The question of Ukrainian grain imports to Europe and Ukraine’s lawsuit against Poland, Slovakia, and Hungary is a continuing ripple of feigned shock and mutual recriminations against the backdrop of the media, the common market, elections in Poland and Slovakia, and the war in Ukraine.
“I was surprised. Certainly, the lawsuit, if they (the Ukrainians) file it, has no legal basis because taking food in an uncontrolled way to an EU member state is probably not an argument,” Slovakia’s Agriculture Minister Jozef Bíreš said on Tuesday, September 19th, in statements given to the press in his home country.

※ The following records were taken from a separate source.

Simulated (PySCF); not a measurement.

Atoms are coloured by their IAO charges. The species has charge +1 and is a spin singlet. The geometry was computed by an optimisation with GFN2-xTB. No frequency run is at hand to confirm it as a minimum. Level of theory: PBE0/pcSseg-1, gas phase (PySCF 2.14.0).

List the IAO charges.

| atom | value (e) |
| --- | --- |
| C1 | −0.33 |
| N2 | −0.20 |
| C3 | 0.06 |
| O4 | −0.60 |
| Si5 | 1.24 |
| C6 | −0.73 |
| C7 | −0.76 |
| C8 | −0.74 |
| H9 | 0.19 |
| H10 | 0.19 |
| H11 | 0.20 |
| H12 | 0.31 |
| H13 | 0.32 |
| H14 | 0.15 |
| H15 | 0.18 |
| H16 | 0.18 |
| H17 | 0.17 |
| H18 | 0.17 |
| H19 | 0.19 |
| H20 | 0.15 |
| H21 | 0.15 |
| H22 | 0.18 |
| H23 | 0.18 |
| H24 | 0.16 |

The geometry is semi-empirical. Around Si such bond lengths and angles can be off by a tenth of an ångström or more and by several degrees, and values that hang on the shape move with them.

Ukraine has offered mechanisms to monitor the amount of grain entering the EU, and Bíreš added that time is limited to negotiate the so-called grain export licensing proposed by Ukraine.
He also announced that Slovakia will expand the EU’s current €5 million in aid to Slovakia’s farmers to €15.7 million.
Poland, Hungary, and Slovakia have banned sales of a list of Ukrainian agricultural products in their country, a unilateral move against the EU commission’s ‘solidarity lanes’ established last year that temporarily removed trade barriers for the agricultural heavyweight and EU member candidate. The ‘solidarity lanes’ are designed to provide a land route for Ukrainian products to reach global markets, as Russia has blockaded the Black Sea. But wheat markets in countries bordering Ukraine were flooded with Ukrainian products and farmers baulked.
The EU Commission justified ending the ban on sales of Ukrainian grain in Poland, Hungary, and Slovakia on the basis of markets no longer being flooded, and said that it would take action again, should the situation repeat itself.
Poland justifies its decision by reminding Kyiv and Brussels that it is still willing to allow Ukrainian products to transit through the country. Slovakia also argues that, if Poland and Hungary maintain their bans, it has no choice but to do the same, as it would become the sole funnel for Ukrainian products.
The wheat conflict has strained otherwise good relations between Slovakia and Poland and Ukraine. Both of the EU countries are also in campaign mode for upcoming elections, in which relations with Ukraine are a prominent issue. In Poland, farmers are the demographic to court, as well.
Polish Minister of European Affairs Szymon Szynkowski told the state-run news agency PAP on Wednesday,
We would like to continue supporting Ukraine, but for this to be possible, we must have the support of Polish citizens.
Szynkowski warned that support to Kyiv may be scaled back in light of the lawsuit filed by Ukraine. Poland has served as a major transit point for weapons and aid to Ukraine and has taken in over 15.4 million refugees since the beginning of the war.
According to unofficial sources cited by PAP, Poland’s foreign ministry on Wednesday, September 20th, called for a meeting with the Ukrainian ambassador following remarks made by President Zelensky in a speech at the United Nations the previous day. In his speech, Zelensky referred to the discord over grain exports as “political theater” that he said was only helping Moscow.
Polish President Andrzej Duda was supposed to meet with President Zelensky at the UN Tuesday, a meeting that ended up not taking place. While expressing regret over the rift with Ukraine, Duda said in an interview with Bloomberg Television,
We cannot allow that Ukrainian grain is sold on the Polish market without any control … We also have our own citizens, we have to care for their interest.”
As the ban by the three countries technically violates common market rules, and some EU countries import Ukrainian wheat, it is also reverberating in Brussels.
European sources in Brussels have expressed equal frustration with Poland’s staunch maintenance of the trade barrier on Ukrainian grain, Politico reports.
“When it suits you, you are in solidarity and when it doesn’t suit you, you are not,” German Agriculture Minister Cem Özdemir said Monday just before a meeting of EU farm ministers.